Found problems: 68
1995 China Team Selection Test, 2
Given a fixed acute angle $\theta$ and a pair of internally tangent circles, let the line $l$ which passes through the point of tangency, $A$, cut the larger circle again at $B$ ($l$ does not pass through the centers of the circles). Let $M$ be a point on the major arc $AB$ of the larger circle, $N$ the point where $AM$ intersects the smaller circle, and $P$ the point on ray $MB$ such that $\angle MPN = \theta$. Find the locus of $P$ as $M$ moves on major arc $AB$ of the larger circle.
1969 IMO Longlists, 39
$(HUN 6)$ Find the positions of three points $A,B,C$ on the boundary of a unit cube such that $min\{AB,AC,BC\}$ is the greatest possible.
2000 District Olympiad (Hunedoara), 3
Let $ \alpha $ be a plane and let $ ABC $ be an equilateral triangle situated on a parallel plane whose distance from $ \alpha $ is $ h. $ Find the locus of the points $ M\in\alpha $ for which
$$ \left|MA\right| ^2 +h^2 = \left|MB\right|^2 +\left|MC\right|^2. $$
1965 IMO Shortlist, 5
Consider $\triangle OAB$ with acute angle $AOB$. Thorugh a point $M \neq O$ perpendiculars are drawn to $OA$ and $OB$, the feet of which are $P$ and $Q$ respectively. The point of intersection of the altitudes of $\triangle OPQ$ is $H$. What is the locus of $H$ if $M$ is permitted to range over
a) the side $AB$;
b) the interior of $\triangle OAB$.
2011 IMAR Test, 1
Let $A_0A_1A_2$ be a triangle and let $P$ be a point in the plane, not situated on the circle $A_0A_1A_2$. The line $PA_k$ meets again the circle $A_0A_1A_2$ at point $B_k, k = 0, 1, 2$. A line $\ell$ through the point $P$ meets the line $A_{k+1}A_{k+2}$ at point $C_k, k = 0, 1, 2$. Show that the lines $B_kC_k, k = 0, 1, 2$, are concurrent and determine the locus of their concurrency point as the line $\ell$ turns about the point $P$.
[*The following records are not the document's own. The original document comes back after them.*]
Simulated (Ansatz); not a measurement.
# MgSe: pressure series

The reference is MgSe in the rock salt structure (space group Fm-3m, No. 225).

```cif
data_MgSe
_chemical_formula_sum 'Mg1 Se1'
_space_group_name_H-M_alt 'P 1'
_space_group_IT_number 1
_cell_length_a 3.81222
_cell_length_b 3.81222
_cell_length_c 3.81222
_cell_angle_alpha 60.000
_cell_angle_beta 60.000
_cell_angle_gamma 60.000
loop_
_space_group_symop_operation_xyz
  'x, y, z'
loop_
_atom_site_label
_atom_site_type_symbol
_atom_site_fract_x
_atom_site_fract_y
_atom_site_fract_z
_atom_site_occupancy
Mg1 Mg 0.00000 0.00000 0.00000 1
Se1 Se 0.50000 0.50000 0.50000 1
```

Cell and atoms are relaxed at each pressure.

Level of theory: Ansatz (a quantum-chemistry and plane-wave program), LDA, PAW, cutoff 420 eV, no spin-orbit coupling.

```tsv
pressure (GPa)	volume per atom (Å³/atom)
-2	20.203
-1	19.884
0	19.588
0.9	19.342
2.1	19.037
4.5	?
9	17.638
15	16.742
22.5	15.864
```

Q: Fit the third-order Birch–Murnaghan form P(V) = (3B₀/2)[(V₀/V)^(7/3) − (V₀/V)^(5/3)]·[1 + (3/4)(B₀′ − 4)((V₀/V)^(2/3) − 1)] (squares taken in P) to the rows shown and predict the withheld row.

2016 Chile National Olympiad, 6
Let $P_1$ and $P_2$ be two non-parallel planes in space, and $A$ a point that does not It is in none of them. For each point $X$, let $X_1$ denote its reflection with respect to $P_1$, and $X_2$ its reflection with respect to $P_2$. Determine the locus of points $X$ for the which $X_1, X_2$ and $A$ are collinear.
1973 IMO Shortlist, 2
Given a circle $K$, find the locus of vertices $A$ of parallelograms $ABCD$ with diagonals $AC \leq BD$, such that $BD$ is inside $K$.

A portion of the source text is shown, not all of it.